That is not your mind
Viewed through the lens of psychology and neuroscience, a classic Zen sutra becomes a springboard for exploring sensory experiences and realizing freedom.
What does it mean to be liberated through one's sensory life? In That Is Not Your Mind! Zen teacher Robert Rosenbaum explores this question by taking readers on a step-by-step journey through the Surangama Sutra. This Chinese Mahayana sutra is known for its emphasis on practicing with the senses (sight, sound, taste, smell, touch, and the Buddhist 'sixth sense' of mind or cognition), as well as its teachings on the necessity of basic ethical commitments, like not killing or stealing, to support the development of one's meditation practice and insight.

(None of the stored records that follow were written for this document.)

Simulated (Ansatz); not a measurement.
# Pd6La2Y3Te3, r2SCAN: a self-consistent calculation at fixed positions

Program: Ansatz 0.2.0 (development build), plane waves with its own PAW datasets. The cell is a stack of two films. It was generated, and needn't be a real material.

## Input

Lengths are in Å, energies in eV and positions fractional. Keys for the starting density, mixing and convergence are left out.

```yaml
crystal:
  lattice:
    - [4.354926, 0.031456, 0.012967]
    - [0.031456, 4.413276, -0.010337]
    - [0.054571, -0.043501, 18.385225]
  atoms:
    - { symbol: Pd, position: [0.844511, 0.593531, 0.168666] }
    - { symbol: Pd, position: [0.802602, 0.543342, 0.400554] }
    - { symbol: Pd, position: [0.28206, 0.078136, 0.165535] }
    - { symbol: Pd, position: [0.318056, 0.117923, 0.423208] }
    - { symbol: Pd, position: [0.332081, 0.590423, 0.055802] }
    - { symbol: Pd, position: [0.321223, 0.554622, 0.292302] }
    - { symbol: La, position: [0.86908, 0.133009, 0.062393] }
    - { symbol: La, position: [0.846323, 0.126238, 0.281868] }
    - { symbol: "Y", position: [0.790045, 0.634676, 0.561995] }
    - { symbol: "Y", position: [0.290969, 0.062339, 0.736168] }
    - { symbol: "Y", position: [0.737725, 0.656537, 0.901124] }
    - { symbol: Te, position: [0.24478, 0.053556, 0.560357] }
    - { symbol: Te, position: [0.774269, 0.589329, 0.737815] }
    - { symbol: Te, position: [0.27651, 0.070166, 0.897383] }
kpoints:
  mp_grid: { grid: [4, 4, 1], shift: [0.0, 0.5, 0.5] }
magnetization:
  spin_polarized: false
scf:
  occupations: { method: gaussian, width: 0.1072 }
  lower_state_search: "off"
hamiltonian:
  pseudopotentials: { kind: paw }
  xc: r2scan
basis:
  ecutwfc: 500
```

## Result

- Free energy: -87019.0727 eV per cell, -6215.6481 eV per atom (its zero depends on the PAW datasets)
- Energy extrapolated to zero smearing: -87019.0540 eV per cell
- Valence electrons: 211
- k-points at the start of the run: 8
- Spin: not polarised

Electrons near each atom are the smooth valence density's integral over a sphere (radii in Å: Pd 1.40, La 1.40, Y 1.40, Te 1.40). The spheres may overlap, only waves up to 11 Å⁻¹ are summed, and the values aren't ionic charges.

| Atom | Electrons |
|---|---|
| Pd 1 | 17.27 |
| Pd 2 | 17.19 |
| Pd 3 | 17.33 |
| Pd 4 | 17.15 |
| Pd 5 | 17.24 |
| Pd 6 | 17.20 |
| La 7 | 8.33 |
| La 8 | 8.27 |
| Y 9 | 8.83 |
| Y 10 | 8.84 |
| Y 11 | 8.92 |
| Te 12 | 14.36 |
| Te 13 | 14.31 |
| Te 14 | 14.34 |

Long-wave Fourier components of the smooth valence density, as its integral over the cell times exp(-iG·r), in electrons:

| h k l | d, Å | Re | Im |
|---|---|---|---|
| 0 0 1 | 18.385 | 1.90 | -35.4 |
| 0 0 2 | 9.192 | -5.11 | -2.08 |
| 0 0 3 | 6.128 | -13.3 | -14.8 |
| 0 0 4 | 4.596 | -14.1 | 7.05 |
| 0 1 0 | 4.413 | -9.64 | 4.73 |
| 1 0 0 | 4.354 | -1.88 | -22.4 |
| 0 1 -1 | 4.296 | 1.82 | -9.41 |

Rosenbaum interweaves passages from the sutra with contemporary insights from neuroscience and psychology, illustrating the usefulness of the text with anecdotes from his life and his forty years of teaching experience. In addition to learning about a sutra that played an important role in the creation of Chinese Chan and Japanese Zen Buddhism, readers are guided through meditations and other practices derived from the sutra's teachings, such as hearing meditations (awareness of sound, awareness of silence, turning hearing inwards) and centering meditations (basic centering as well as centering on compassion).
"One of the most difficult aspects of Buddhist practice is wrapping our minds around how every moment is both a deceptive seeming and also a true gateway to awakening," writes Rosenbaum. "Nothing is hidden, but there is an infinite field we cannot see.